Working with corporate clients in New York and Madrid, students in our master’s in data science program presented their capstone projects last month. Two teams developed systems for analyzing international case law and the spread of information on Twitter for Synergic Partners, a big data consulting firm based in Madrid. A third team developed a system for classifying U.S. patent applications by their underlying technologies for the investment bank Goldman Sachs. “The students produced results that should prove useful to their clients and possibly others,” said computer scientist Eleni Drinea, a Columbia lecturer who taught the capstone class. The projects are summarized below.
Mapping U.S. Patent Applications
Patent applications in the United States are classified by technology in a large database but search results often leave out related technologies. In a project for an investment banking firm in New York City, this team used a topic modeling technique called Latent Dirichlet Allocation (LDA) to analyze the text of all utility patents filed in 2014 to infer their underlying themes. They found that their technique nicely complemented the U.S. Patent and Trademark Office’s classification system to provide a fuller picture of overlapping technologies. The team used Python, Kibana, Elastic Search and Shiny to explore, validate and visualize their data and results.
Students: Gabrielle Agrocostea, Francisco Arceo, Abdus Khan, Justin Law and Tony Paek.
Automating Case Law Analysis
Understanding legal precedents is critical to prosecutors and defense lawyers in plotting their strategy at trial and predicting the trial’s outcome. In a project for Synergic Partners, a consulting firm in Spain, this team used case law from the United Nations Office on Drugs and Crime (UNODC) to develop an interactive system for analyzing the data. They demonstrated that the dashboard they developed could be connected to an external database to pull in additional information to complement the UNODC’s data. The team used Python, Kibana, Elastic Search and Shiny to explore, validate and visualize their data and results.
Students: Lin He, Mandeep Singh, Bella Wang and Barbara Welsh.

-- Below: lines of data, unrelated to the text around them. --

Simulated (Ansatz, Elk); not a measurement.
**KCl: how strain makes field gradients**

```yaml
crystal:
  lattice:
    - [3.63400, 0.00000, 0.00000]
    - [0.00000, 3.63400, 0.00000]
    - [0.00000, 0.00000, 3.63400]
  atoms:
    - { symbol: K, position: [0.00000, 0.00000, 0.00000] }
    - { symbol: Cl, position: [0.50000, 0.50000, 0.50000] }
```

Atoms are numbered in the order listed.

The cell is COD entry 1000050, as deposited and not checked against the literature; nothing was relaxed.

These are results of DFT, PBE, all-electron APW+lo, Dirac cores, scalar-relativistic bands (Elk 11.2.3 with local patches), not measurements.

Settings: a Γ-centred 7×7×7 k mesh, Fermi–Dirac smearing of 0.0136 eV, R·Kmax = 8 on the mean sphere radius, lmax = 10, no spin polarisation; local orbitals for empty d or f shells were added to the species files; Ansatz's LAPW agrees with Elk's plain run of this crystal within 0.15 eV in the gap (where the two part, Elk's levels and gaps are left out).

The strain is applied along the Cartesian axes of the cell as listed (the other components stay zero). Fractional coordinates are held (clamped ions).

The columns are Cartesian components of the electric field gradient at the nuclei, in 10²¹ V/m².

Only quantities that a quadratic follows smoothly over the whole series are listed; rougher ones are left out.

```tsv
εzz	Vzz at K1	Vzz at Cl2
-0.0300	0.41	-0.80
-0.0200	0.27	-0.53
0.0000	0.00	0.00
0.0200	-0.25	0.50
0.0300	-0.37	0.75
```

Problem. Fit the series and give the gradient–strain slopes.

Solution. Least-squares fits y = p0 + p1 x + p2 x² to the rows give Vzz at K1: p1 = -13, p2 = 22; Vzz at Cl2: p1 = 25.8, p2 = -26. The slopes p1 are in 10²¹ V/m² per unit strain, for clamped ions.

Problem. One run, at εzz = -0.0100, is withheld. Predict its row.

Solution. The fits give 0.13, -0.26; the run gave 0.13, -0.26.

Mapping Data Science Influencers on Twitter
Twitter is full of posts tagged #BigData and #DataScience. Which are the ones that people pay attention to most? In a project for Synergic Partners, this team used network science and text-mining techniques to identify Twitter influencers in data science. They built a projected network by combining “retweet” and “mention” layers into a single layer and discovered communities using the K-Clique, Modularity, Random Walk and Mixed Membership Blockmodel community detection algorithms. They identified community influencers using centrality metrics and characterized users and communities using LDA. With a limited dataset of less than 200,000 tweets, they found that the modularity and random walk techniques produced the most coherent communities based on user demographics and influencers. An interactive visualization showed each community’s network and user demographics.
Students: Casey Huang, Claire Liu, Jordan Rosenblum and Steven Royce.
— Kim Martineau